The world's largest Christian TV channel, the California-based Trinity Broadcasting Network, has become embroiled in a multimillion-dollar financial scandal after members of the family that founded it alleged widespread embezzlement.

The claims – by Brittany Koper, whose grandfather Paul Crouch founded TBN, and by Joseph McVeigh, another family member – describe exorbitant spending on mansions in California, Tennessee and Florida, private jets and even a $100,000 (£63,000) mobile home to house the dogs of Crouch's flamboyant wife, Janice.

The network, which claims to broadcast in every continent except the Antarctic and has 18,000 affiliates, was set up by Crouch in the 1970s and preaches a "prosperity gospel" which promises material rewards to those who give generously.

Two years ago it declared a net worth of more than $800m, although in recent years it has faced increasing financial problems. Details of the claims are contained in cases filed with the California courts by McVeigh, who says he was targeted by the network, and 26-year-old Koper, who was fired in September.

According to the lawsuit, reported in US newspapers, Paul Crouch Sr obtained a $50m luxury jet for his personal use through a "sham loan", while church funds – many of which come from donations during events like its "Praise-a-thons" – paid for the dogs' mobile home.

McVeigh's lawsuit makes the most damning allegations, claiming "unlawful and unreported income distributions to Trinity Broadcasting's directors" with "multiple jet aircraft, including a $50m Global Express luxury jet aircraft purchased for the personal use of the Crouches through a sham loan … as well as an $8m Hawker jet aircraft purchased by Trinity Broadcasting for the personal use of director Janice Crouch".

It also describes the purchase of "multiple motor vehicles, including a $100,000 motor home purchased by Trinity Broadcasting as a mobile residence for director Janice Crouch's dogs".

Directors of the network are also accused of misusing funds to cover up sex scandals, including the alleged "cover-up and destruction of evidence concerning a bloody sexual assault involving Trinity Broadcasting and affiliated Holy Land Experience employees; the cover-up of director Janice Crouch's affair with a staff member at the Holy Land Experience; the cover-up of director Paul Crouch's use of Trinity Broadcasting funds to pay for a legal settlement with Enoch Lonnie Ford (a former TBN employee who said he had a homosexual affair with [founder] Paul Crouch)".

Brittany Koper, the network's former finance director, claims she was fired after she discovered the extent of the financial wrongdoing.

Her lawsuit follows one by the church against her – later dismissed – which alleged that Koper and her husband used forged documents to embezzle funds to buy cars, jewellery and a fishing boat.

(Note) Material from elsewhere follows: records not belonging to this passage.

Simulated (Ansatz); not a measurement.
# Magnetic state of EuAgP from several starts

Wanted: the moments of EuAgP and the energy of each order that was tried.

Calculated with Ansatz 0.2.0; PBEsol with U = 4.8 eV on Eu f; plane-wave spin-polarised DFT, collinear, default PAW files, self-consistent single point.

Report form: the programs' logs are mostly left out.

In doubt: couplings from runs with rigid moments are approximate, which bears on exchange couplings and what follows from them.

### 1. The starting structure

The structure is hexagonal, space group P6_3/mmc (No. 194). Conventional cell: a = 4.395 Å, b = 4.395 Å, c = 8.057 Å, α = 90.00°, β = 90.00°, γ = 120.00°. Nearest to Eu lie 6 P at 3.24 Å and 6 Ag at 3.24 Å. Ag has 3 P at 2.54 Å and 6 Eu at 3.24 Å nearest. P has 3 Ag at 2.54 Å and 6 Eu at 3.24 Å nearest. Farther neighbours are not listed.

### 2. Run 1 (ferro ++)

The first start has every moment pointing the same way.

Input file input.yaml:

"She blew the whistle and got terminated," Koper's lawyer, Tymothy MacLeod, told the Los Angeles Times. "Brittany has done the right thing. It's admirable that someone on the inside of TBN has come forward and is revealing to the world exactly what is going on behind those closed doors."

"These large ministries, they do become family enterprises… and in many ways that can be a most precarious problem for them," David E. Harrell, a professor emeritus of American religion at Auburn University, who has written about well-known televangelists told Associated Press. "Business squabbles, if they're complicated with family squabbles, can get nasty indeed."

TBN is no stranger to outside scrutiny. In 1998, the elder Crouch secretly paid an accuser $425,000 to keep quiet about allegations of a homosexual encounter which he has consistently denied, saying he settled only to avoid a costly and embarrassing trial.

In 2000, after a five-year battle, a federal appeals court overturned a ruling by the Federal Communications Commission that found Crouch had created a "sham" minority company to get around limits on the number of TV stations he could own.

The network's lawyer has denied allegations accusing McVeigh and the Kopers of working together to steal from the ministry. He said the Crouches travel by private jet because they have had "scores of death threats, more than the president of the United States".